Every transfer period you hear about the big clubs spending staggering amounts of money to bring in new talent. Maybe it works, maybe it doesn’t. Befitting its status as one of Electronic Arts’ biggest titles, the company has lavished many features on the series. I love a lot of FIFA 13, but as well put together as the game is – with the licenses, online features, and gloss – the gameplay can be both beautiful and frustrating.
FIFA's gameplay is capable of free-flowing, graceful play that replicates real-life action and which gives you all kinds of tactical gameplay options. Other times players' actions, particularly when a free ball is contested, are pre-determined by animations that are oblivious to the circumstances, player physics, and your controller inputs. Sometimes you may slide tackle a loose ball instead of shooting it on goal because the game logic has already given “control” of the ball to the defender even though it’s still in free space. On defense this is frustrating when you expect your player to clear the ball.
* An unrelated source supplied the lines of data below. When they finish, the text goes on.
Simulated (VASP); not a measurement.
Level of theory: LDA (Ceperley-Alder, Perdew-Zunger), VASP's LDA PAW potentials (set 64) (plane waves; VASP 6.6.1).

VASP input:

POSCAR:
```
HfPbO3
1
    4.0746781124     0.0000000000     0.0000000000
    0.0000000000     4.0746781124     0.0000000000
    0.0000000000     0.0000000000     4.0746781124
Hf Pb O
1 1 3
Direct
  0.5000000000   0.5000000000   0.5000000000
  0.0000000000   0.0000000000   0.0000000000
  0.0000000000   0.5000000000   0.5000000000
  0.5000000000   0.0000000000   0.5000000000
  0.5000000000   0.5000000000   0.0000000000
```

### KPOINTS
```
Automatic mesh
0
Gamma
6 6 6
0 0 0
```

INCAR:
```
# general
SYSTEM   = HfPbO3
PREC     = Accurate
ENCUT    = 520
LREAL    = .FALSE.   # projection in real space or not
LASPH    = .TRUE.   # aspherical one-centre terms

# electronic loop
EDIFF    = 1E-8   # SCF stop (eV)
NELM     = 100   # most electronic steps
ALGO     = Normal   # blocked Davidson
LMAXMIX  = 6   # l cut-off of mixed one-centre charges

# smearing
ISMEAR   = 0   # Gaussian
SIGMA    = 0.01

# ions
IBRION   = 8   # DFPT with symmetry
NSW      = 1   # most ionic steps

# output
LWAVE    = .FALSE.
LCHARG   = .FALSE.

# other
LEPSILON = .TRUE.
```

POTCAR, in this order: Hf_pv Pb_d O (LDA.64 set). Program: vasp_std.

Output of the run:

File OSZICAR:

These moments of inauthenticity stand in contrast to FIFA 13’s otherwise laudable improvements. The new offensive AI runs open up the attack, playing along the touchlines is now possible, variable first touch adds a welcome element of uncertainty, and the Complete Dribbling controls (similar to FIFA Street) are easier to perform and arguably more useful than the skill moves. This year I even had more control over headers in the middle of the field – although headers and play inside the box in general remain a mess of shoddy logic and bad play. Seeing players trip over themselves also demonstrates that the physics still need work.
The game’s feature set is bolstered by international duties in career mode, which is particularly fun if you are a player. Your fight to get into the starting 11 on your club side may be replicated on your international side, and you now also have the power to request a transfer from your club. Managers get to choose their international squads, but you won't see the back-and-forth player dialogue that you'll see when managing your club side. The form and morale system was mainly okay, although there were a few times when I couldn't figure out why a star player's morale was level after I'd benched them for several weeks. In general, I'd love to see more options in the career mode such as club sponsorships and a training staff.
FIFA 13's various online configurations have really taken off. I like the relegation/promotion of the Seasons format, which has proliferated to 11 vs. 11 and Ultimate team play. The latter is particularly improved because it's easier to get coins in the early stages of the mode. Contrary to EA's initial portrayal, you get a superstar captain, but only for the first match. Although the series still lacks a full-fledged online franchise offering (which every other EA Sports game has now), the aforementioned additions are cool, and the Match Day mode is fun because it modifies player form based on real-life performances and highlights big matches every week.
FIFA 13 captures a lot of the passion and pageantry of world football, but beneath the surface its gameplay flaws can hinder the beautiful movements that truly make the sport great.
I love a lot of FIFA 13, but as well put together as the game is the gameplay can be both beautiful and frustrating.